Washington — Secretary of State Hillary Rodham Clinton called on Asian countries to continue their progress toward democratic reform and emphasized the importance of women’s rights at the International Women’s Leadership Forum on July 9 in Ulaanbaatar, Mongolia.
Clinton commended Mongolia for its recent history of successful elections and urged other nations to follow its example by recognizing the important connection between democracy and equal participation.
“If there is one characteristic that every strong democracy in the world shares, it is that they are fully open to all of their citizens — men and women — and a democracy without the participation of women is a contradiction in terms,” Clinton said. “So whenever we talk about how to support democracy, we must be sure that women are not just a part of the discussion, but at the table to help lead that discussion" and countries must "remain committed to helping more women worldwide gain roles in their governments, their economies and their civil societies.”
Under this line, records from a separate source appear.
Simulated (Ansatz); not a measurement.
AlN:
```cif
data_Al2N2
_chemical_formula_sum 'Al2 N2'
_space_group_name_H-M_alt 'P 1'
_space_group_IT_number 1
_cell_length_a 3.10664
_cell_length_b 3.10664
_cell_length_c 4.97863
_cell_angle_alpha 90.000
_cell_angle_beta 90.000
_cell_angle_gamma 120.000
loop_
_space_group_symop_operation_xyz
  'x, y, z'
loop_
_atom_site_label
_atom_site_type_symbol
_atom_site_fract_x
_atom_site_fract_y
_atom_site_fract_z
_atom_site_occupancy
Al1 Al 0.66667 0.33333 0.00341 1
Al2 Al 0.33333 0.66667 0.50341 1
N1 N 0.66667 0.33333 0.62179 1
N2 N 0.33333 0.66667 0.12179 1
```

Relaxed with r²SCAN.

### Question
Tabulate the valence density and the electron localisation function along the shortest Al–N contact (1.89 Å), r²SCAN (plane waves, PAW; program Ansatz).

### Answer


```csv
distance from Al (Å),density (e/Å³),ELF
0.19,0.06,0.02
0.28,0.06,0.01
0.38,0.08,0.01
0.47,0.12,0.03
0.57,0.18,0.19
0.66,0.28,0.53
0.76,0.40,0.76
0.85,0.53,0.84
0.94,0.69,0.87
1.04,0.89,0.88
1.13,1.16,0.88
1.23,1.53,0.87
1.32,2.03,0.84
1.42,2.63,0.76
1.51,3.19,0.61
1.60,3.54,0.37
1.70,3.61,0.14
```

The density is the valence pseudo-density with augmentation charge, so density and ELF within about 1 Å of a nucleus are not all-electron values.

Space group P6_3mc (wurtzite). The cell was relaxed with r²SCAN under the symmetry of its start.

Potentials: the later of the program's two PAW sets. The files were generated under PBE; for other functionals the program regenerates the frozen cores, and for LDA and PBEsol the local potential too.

Recalling her first visit to Ulanbaataar as first lady 17 years ago, Clinton said that her admiration for Mongolians’ commitment to democracy had since grown with the successful administration of six elections, the passage of a long-awaited freedom of information law and evidence of greater political debate on Mongolian television. Mongolia’s path toward democratization, in combination with the steps taken by countries like Burma and Timor-Leste, are a testament to what Asia can accomplish, she said, but more must be done to ensure the development of a stable, norms-based regional order.
“This is the right time to be reminding ourselves about the importance of democracy in Asia as many countries grapple with the question of which model of governance best suits their societies and circumstances, because the path they choose will shape the lives of billions of people of the region and beyond,” Clinton said. “And what we want for the people of this region, as we do for the entire world, is that you be free to make these choices for yourselves, because people who are free to choose overwhelmingly choose democracy.”
Though some governments continue to resist reforms and restrict their people's freedom, Clinton said, people across Asia are nevertheless beginning to call for significant political and social change, and democratic nations must reaffirm the advantages of democracy and rebut the erroneous arguments used by its opponents.
Opponents often argue that democracy threatens a nation’s stability, failing to recognize that it offers society a safety valve, she said.
“It is true that clamping down on political expression or maintaining a tight grip on what people read or say or see can create the illusion of security, but illusions fade because people’s yearning for liberty [does] not,” Clinton said, alluding to a tactic frequently used by authoritarian regimes. Democracy, in contrast, creates real security in turbulent times because it enables minorities to express their views peacefully and ensures that elections give legitimacy to leaders who must make difficult decisions for the national good.
Some also claim that democracy is a luxury that only wealthy countries can afford, but this argument is fallacious, she said, because long-term economic liberalization cannot occur without political liberalization.
“Countries that want to be open for business but closed to free expression will find the approach comes with a cost,” Clinton said. “Without the rule of law, people with a good business idea or money to invest cannot trust that contracts will be respected and corruption punished, or that regulations will be transparent and disputes resolved fairly, and many will end up looking for opportunities elsewhere.” Countries that deny their workers universal rights also tend to suffer losses in productivity due to labor unrest.
In short, Clinton said, attempting to hold back the tide of political liberalization is “a losing battle” because growing prosperity creates a middle class that eventually demands a role in politics and governance. South Korea, Japan, Indonesia, Taiwan and Mongolia have all illustrated this inexorable relationship in the course of their development.
Nations striving toward democratic governments can learn from, and be held accountable by, successful democracies, Clinton explained. She said fledgling democracies can receive the support they need through participation in the Community of Democracies (CD), an intergovernmental organization of democracies and democratizing countries. Citing the CD’s ongoing initiatives in Tunisia and Moldova, Clinton said the organization can help countries strengthen the rule of law, defend civil society and tackle corruption.
A vital component of democratization is women's participation, Clinton said, and there is still much more to be done to promote women's rights. Women leaders must build support networks and democratizing countries must protect civil society, since women active in civil society and NGOs are often those who manage to break into democratic politics.
Clinton concluded by reaffirming that Asian countries must ensure in the coming decades that their people not only become wealthier, but also freer.
“I’ve said before that much of the history of the 21st century will be written in Asia, and it may turn out to be a century in which economies grow, conflicts are avoided, security is strengthened, and those would be good outcomes and we are working hard to achieve them,” she said. “But they will not be sustainable unless we are also working to reinforce an architecture of rights-based rule of law in every nation in every region of the world.”
After addressing the International Women’s Leadership Forum, Clinton launched the Leaders Engaged in New Democracies (LEND) Network, a CD initiative that uses modern communication technology to create an online forum for leaders to exchange information about the construction of their own democracies.